CRAFTING AN INTERNATIONAL LEGAL FRAMEWORK FOR RENEWABLE ENERGY ON THE HIGH SEAS.

AuthorHutchins, Todd Emerson
  1. Introduction 486 II. Ocean Renewable Energy Renaissance and the Push to the High Seas 489 A. Wind Power 489 B. Wave Power 491 C. Biomass Conversion 493 III. The Existing Framework for High Seas Resources 494 A. Balancing High Sea Freedoms with Resource Rights 494 B. LOSC's Silence Regarding High Seas OREs 497 1. The Right of All Nations to Develop ORE on the High Seas 498 2. OREs as 'Installations' Under the LOSC 499 C. Problems with the Status Quo 501 1. Insufficient Flag State Regulation 501 2. Threat to Navigational Freedoms 502 3. Lack of Environmental Safeguards 502 4. National Appropriation of High Seas Resources 505 5. Spatial Discontinuity Created by ORE 506 6. Lack of Judicially Recognizable Standards for Resolving ORE Disputes 507 IV. Potential Approaches to High Seas ORE Management 507 A. Extending Coastal State Exclusive Economic Control 508 B. Non-Contiguous Exclusive ORE Development Zones 508 C. Regional Organizations 509 D. Universal Internationalist Management Authority 510 V. How the United Nations Should Implement a Hybrid Approach 511 VI. Conclusion 513 I. INTRODUCTION

    Modern civilization relies on electricity to power everything from cities and cars to computers and commerce, yet the fossil fuels currently relied upon are insufficient to meet growing demands, unsustainable, and environmentally dangerous. (1) The oceans offer alternative potential energy sources. New technological advances herald an ocean renewable energy (ORE) "renaissance" due to the advent of floating wind turbines, wave energy devices, and efficient marine biomass conversion processes. (2) With increasing demand, promising technologies, and a number of factors pushing projects further from shore, ORE development on the high seas beyond national jurisdiction is not a matter of if, but rather when and how. If left unregulated, disorderly development will result in inequitable resource allocation and environmental damage. Regulatory, financial, and energy plans for ORE resources must be coordinated to prevent irreparable harm to marine ecosystems and geopolitical disputes. (3)

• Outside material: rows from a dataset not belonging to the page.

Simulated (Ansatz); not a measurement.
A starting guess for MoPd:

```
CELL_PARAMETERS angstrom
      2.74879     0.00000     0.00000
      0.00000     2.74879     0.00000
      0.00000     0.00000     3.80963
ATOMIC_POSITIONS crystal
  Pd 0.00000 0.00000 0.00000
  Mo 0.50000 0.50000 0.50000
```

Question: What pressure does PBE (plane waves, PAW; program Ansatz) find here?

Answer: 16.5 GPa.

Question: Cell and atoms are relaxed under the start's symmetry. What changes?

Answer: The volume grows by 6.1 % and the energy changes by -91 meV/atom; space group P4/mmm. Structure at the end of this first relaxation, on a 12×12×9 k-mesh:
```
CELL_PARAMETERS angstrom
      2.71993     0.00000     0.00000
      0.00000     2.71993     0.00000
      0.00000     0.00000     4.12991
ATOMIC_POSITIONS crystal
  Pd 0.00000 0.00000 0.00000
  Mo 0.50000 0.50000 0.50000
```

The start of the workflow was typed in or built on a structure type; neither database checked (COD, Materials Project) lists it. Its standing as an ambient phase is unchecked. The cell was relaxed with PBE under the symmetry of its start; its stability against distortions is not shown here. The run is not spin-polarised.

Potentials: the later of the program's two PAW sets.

    The United Nations Convention on the Law of the Sea (LOSC) allocates ocean resources, such as fish stocks and undersea oil, among states; however, its drafters never contemplated vast ORE farms on the "high seas" (4)--the open ocean beyond areas where the coastal state exercises jurisdiction over natural resources on the surface and in the water column. (5) The LOSC's silence regarding high seas OREs starkly contrasts with its detailed provisions for resource allocation in other maritime zones, including, for example, absolute coastal state resource control in the territorial sea; (6) coastal state sovereign rights to living and nonliving resources outside the territorial sea up to 200 nautical miles (nm) from the baselines in the Exclusive Economic Zone (EEZ); (7) coastal state sovereign rights to the resources of the continental shelf, which may legally extend up to 350 nm or more from the baseline depending on ocean floor topography; (8) and shared international communal rights to mineral resources on the deep seabed, which is the seafloor beyond the continental shelf, (9) managed by the LOSC-created International Seabed Authority for the benefit of all mankind. (10) Silence on ORE in the LOSC means that default rules for the high seas resources allocation apply, thus the LOSC permits all states equal and extensive "freedoms of the high seas" in those areas beyond national jurisdiction. (11) Consequently, the current Law of the Sea framework permits all states to develop high seas OREs but provides no guidelines on how such resource development should be allocated, managed, and operated.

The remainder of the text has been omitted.